In the Math Corner of my July 2023 Diary I posted the following brainteaser. It's one of Dr Peter Winkler's at the National Museum of Mathematics. He calls it "Subtracting Around the Corner."
Write down four integers between 0 and 100, in a horizontal line. Now perform the following operation: Compute the (absolute) difference between the first and second, and write it under the first; then write the difference between the second and third under the second; then the difference between the third and the fourth, under the third; finally, the difference between the fourth and the first, under the fourth. You now have a new line of four integers, still between 0 and 100.
Example: If you start with 41 22 6 93, your new line will be 19 16 87 52.
If you repeat this operation you will eventually reach 0 0 0 0. (Why? Note that with five numbers instead of four, this might never happen.) Your score is the number of operations it takes to reach this sorry state.
For the example above, you end up with
41 22 6 93
19 16 87 52
3 71 35 33
68 36 2 30
32 34 28 38
2 6 10 6
4 4 4 4
0 0 0 0
for a score of 7 (pretty crummy).
What's the highest score you can achieve?
First, here is the solution posted by Dr Winkler to National Museum of Mathematics subscribers, 7/16/22.

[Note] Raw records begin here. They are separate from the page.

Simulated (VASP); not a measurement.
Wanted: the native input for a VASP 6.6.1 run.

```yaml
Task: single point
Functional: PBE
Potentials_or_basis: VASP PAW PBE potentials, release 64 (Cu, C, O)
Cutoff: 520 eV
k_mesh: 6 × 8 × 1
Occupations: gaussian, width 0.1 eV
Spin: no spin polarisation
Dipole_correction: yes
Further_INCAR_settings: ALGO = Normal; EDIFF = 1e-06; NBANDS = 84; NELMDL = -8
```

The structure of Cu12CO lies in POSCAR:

The reason your number sequence dives so quickly down to 0 0 0 0 is that any odd-even pattern becomes all even after at most four operations. At that point you might as well cut every number in half; it won't change your score from that point.
It follows that if you don't cut your numbers in half when they all become even, any string of numbers that gives you a decent score will come down to a string of relatively high powers of two (e.g., 16 16 16 16) before it hits bottom. Thus, to construct a high-scoring sequence, we might want to begin with something like that and somehow proceed backwards.
How can we reverse the process? It helps to note that if we take signed differences from left to right instead of absolute differences, they sum to zero. In symbols, if the list of numbers is A B C D, then we've been computing |A-B|, |B-C|, |C-D|, and |D-A|; if we instead compute A-B, B-C, C-D, and D-A, we get numbers that add up to 0. It follows that either the largest of our four absolute differences is the sum of the other three, or the largest plus the smallest is the sum of the other two.
Once we have the signed differences, it's easy to take a backward step: start with 0, add the first difference, then the second, then the third (adding the fourth will get you back to 0). If some of the resulting numbers are negative, just add the same amount to each to boost them to any level you want.
Suppose that we've been working backwards and currently looking at a sequence containing, in some order, the numbers E, F, G, and H, where E is the smallest, F the next smallest, and H the largest (possibly with ties).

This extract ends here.